During President Obama’s November 13th visit to Nay Pyi Taw for the 9th ASEAN Summit, the US President met with a number of political officials and representatives to discussed Burma’s current political situation, including Speaker of Pyithu Hluttaw (Lower House of Parliament) Thura U Shwe Mann, Speaker of the Amyotha Hluttaw (Upper House of Parliament) U Khin Aung Myint, opposition leader Daw Aung San Suu Kyi, and various Hluttaw representatives, including ethnic minority representatives.

Regarding his meeting with President Obama, Dr. Banyar Aung Moe stated that the US President acknowledged changes that had taken place in Burma during its democratic transition, while highlighting the importance of providing full rights and increased opportunities to ethnic groups.

According to Nai Hongsar, leader of the Nationwide Ceasefire Coordination Team (NCCT) and Vice-Chairman of the New Mon State Party (NMSP), the NCCT submitted a letter to President Obama stating that Burma’s ethnic armed groups are currently engaged in a national peace process, while identifying difficulties the armed groups are facing in negotiations with the Burmese government.

“After the Tatmadaw [Burmese military] has been in power for more than fifty years, it does not seem likely that it [the military] will give up its power. The 2008 Constitution also provides protection for its [the Tatmadaw’s] power. If the Tatmadaw does not accept [the negotiations], the Constitution will not be changed in any way,” Nai Hongsar told IMNA.

Nai Hongsar continued that President U Thein Sein agreed to engage in discussions and work toward accomplishing the NCCT’s proposal [to form a Union Army], and the Union Peace-Making Working Committee (UPWC)’s proposal [.],after the signing of a nationwide ceasefire agreement and subsequent political talks.

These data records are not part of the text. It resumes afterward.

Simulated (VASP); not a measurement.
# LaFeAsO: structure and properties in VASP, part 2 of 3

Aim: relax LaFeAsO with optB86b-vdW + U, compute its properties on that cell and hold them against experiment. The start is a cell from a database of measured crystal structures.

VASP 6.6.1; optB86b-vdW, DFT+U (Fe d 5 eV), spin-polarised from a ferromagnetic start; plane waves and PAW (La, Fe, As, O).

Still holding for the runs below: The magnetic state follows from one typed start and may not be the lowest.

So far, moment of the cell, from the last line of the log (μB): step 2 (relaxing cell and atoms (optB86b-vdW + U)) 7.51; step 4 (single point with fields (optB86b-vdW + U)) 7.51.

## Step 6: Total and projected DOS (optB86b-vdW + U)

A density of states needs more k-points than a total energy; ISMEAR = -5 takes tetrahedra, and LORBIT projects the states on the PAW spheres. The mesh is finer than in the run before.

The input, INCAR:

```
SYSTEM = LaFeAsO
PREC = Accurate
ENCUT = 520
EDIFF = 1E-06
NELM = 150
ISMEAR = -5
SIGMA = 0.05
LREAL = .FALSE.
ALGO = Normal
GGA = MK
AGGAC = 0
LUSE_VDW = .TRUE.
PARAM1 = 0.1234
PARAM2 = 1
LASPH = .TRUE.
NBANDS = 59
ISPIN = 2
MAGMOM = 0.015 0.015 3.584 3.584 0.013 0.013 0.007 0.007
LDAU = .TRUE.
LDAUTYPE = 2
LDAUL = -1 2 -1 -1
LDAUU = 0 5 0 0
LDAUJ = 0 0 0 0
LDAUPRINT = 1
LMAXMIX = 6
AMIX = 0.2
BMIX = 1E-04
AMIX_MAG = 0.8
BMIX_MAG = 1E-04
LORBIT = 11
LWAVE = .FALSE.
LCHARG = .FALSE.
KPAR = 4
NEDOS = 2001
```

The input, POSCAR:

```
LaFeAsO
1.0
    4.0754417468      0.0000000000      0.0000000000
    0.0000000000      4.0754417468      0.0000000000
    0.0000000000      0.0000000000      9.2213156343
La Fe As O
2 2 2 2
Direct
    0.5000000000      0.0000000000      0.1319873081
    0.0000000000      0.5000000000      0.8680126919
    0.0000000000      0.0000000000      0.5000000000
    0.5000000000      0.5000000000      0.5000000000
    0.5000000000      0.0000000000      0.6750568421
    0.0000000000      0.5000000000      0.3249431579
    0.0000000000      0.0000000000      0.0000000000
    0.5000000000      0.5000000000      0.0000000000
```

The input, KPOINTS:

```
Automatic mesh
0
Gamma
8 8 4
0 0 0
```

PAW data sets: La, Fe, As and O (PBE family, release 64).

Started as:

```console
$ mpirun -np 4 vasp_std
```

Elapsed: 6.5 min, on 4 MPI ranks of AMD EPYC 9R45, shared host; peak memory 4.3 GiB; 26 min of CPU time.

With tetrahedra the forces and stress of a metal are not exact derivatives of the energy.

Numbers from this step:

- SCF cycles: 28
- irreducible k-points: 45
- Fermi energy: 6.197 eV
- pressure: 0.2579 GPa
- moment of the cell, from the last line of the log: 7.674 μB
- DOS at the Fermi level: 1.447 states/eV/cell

Although September’s 6th round peace talks between the UPWC and the NCCT failed to garner agreement on a number of points, both sides met for an informal meeting earlier this month in Nay Pyi Taw, at which point both sides agreed to engage in another round of talks by the end of this month.

During his stay in Nay Pyi Taw on November 13th, US President Barak Obama announced that in order to be able to better support Burma’s democratic transition, the US will be introducing a Peace Corps program in Burma beginning in 2015.